Tasted in Fontenay with Thierry Mothe, 16 April, 2014.
Domaine du Colombier
42 Grande rue
89800 FONTENAY-PRES-CHABLIS
Tel. +33 (0)3 86 42 15 04+33 (0)3 86 42 15 04
www.chabliscolombier.com
The Domaine du Colombier has been a family domaine since 1887. In 1957 Guy Mothe came to the helm, today his three sons, Jean-Louis, Thierry and Vincent work the 54 hectares of vines. The Domaine started to sell in bottle in the mid-1980’s. Today, it produces 250k bottles of which ~85% are exported.
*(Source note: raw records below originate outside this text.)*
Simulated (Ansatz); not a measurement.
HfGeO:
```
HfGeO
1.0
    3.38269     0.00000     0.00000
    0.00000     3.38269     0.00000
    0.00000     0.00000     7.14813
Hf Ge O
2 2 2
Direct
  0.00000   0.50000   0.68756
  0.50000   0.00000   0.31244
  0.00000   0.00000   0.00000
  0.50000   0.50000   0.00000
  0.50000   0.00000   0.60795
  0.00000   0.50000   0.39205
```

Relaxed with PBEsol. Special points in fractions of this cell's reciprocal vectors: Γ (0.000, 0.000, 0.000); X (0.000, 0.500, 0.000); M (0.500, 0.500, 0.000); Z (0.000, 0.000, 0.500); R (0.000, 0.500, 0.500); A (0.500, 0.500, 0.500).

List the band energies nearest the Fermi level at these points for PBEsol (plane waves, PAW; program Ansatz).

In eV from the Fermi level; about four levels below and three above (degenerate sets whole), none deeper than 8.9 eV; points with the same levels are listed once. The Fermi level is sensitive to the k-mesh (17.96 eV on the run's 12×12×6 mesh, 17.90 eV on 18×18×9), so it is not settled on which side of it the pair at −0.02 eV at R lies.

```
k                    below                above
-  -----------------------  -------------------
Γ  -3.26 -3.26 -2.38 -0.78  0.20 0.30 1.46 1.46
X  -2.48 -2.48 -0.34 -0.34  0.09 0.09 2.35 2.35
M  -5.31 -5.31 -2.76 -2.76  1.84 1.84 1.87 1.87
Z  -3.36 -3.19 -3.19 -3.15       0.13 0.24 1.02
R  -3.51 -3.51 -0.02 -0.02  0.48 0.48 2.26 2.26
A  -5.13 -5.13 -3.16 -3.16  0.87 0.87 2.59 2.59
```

Everything is picked by machine here, which allows them to pick 54 hectares in 8-10 days, depending on the harvest conditions – they managed the 2013 harvest n only 7 days as they needed to go faster. Fermentations are cool – around 17-18°C, whilst malolactic fermentation is allowed to reach 19°C. Only the domaine’s Grand Cru gets some oak elevage – 20% in up to 5 year-old barrels. One barrel of Chablis Vieilles-Vignes also gets this treatment.
2013 Petit Chablis
This was bottled at the start of March.
The nose is fresh and sweetly pretty. This is quite full flavoured and tasty – but seems to me more like Chardonnay than Petit Chablis(?)
2012 Chablis
Pretty, freshly cut herbs. More width, intensity and in-particular, density. A super peak of flavour in the mid-palate and into the finish. Very good.
2012 Chablis Vieilles-Vignes
Just the one barrel of wine made from the grapes of these 45 year-old vines sees oak elevage – but that works out to be 10% of the cuvée.
The nose is fresh but rather more shy – just faintly sweet. Rounder, with just a little more flesh. The concentration exerts itself in the mid-palate – very tasty – it’s lovely in the finish too. Yum!
This nose has a more ripe and concentrated yellow-skinned fruit aromatic – then a slowly evolving and very pretty floral element. Fresh, hardly any fat, just a lovely mouth-watering flavour. A super growth of flavour that slowly fades in the finish. Not super-concentrated but super-enjoyable.
2012 Chablis 1er Fourchaume
Here is a denser, more powerful nose that slowly adds higher tones too to round it out. Fuller, with more density. this is the more mineral – it’s impressive, but I’ve a preference for the über-pretty Vaucopins.
2011 Chablis Bougros
The pyrazine/asparagus vegetal nose is my first impression but slowly there is also honey and almonds in the glass – it’s starting to become much more appealing. Lithe and well-balanced. There’s extra concentration and density here – much more length too. I don’t find the vivacity of the domaine’s 12s though.